Choosing social media
By Louis Eksteen
The range of social media options is increasing at pace. Brands need to constantly evaluate new platforms to figure out if their consumers expect them to be there. But with a dizzying array of options, which social media will give the most uplift?
I believe there is no right answer to fit all brands. The question should really be in two parts:
- Which social media are right for me and my brand?
- Which social media are used by my target consumers?
In other words I believe there is, firstly, a place for doing something really great on your own terms on your own chosen platform. This means not blindly following consumers to the platforms they’re already on, but doing something amazing and true to yourself. The consumers that find you there will be rewarded with excellent content and engagement. Then you can look at what potential and real customers are doing on social media.
Build it and they will come
Take fashion as an example. Small, bespoke brands, retailers and quirky image bloggers were quick to recognise the value of Instagram for niche buzz. Since fashion brands found Instagram, consumers have sought out the best fashion accounts to follow themselves. This world is far removed from a relentless pursuit of likes.
The result is a lower quantity of followers, but a higher desirability evident in the followers your brand attracts. Of course this strategy works well for fashion, but amazingly not all fashion brands are even aware of the power of Instagram. Or Pinterest.
A strategy of being on a specific social platform or two can draw the core fans, because they feel they found you, without you having to entice them with all sorts of marketing gimmickry. Post it and they will come.
Follow the cat to the brewery
On the other hand, using a specific platform because your influencers are there already may work too. Social media for pets is becoming a major trend. Quaintly still called “communities” at Dogster and Catster, pet lovers can act out their pets’ social lives in communities who care.

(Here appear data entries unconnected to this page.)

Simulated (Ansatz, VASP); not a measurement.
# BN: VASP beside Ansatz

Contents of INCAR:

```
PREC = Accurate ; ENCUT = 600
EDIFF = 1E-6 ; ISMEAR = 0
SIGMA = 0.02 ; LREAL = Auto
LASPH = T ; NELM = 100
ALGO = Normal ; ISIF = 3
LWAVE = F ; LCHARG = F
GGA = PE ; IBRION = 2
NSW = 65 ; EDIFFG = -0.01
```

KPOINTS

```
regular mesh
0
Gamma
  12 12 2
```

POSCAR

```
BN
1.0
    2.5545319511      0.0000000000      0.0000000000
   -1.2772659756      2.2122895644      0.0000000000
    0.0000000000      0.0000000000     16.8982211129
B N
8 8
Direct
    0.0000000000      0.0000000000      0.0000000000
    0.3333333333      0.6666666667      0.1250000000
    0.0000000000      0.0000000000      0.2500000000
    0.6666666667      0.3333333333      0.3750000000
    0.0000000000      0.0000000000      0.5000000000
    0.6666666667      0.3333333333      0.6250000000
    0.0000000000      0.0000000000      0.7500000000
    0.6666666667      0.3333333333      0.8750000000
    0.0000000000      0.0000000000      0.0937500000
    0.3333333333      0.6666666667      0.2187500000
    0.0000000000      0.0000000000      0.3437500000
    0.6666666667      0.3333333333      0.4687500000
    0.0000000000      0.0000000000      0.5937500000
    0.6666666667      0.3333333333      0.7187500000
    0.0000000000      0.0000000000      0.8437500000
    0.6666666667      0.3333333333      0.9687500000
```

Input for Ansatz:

Imagine if Hill’s were to create a deal with Catster to participate on the network (which is still primitive, basically a cross between an old-school forum and a community chat group rather than a social media network), to bring a brand page or two to life. Commercialisation is obviously frowned upon, but the rewards for first movers, if you get it right, should be a treat.
Also try the unusual Untappd, a “mobile social check-in and discovery network specifically for beer enthusiasts”. This fun brewery and beer lovers’ social media network is business-savvy, offering marketers a host of interesting ways to interact with beersters.
So what is the moral of this tale, the spin of the plot, I hear you ask? Simply that social media is what you make of it, not what it makes of you.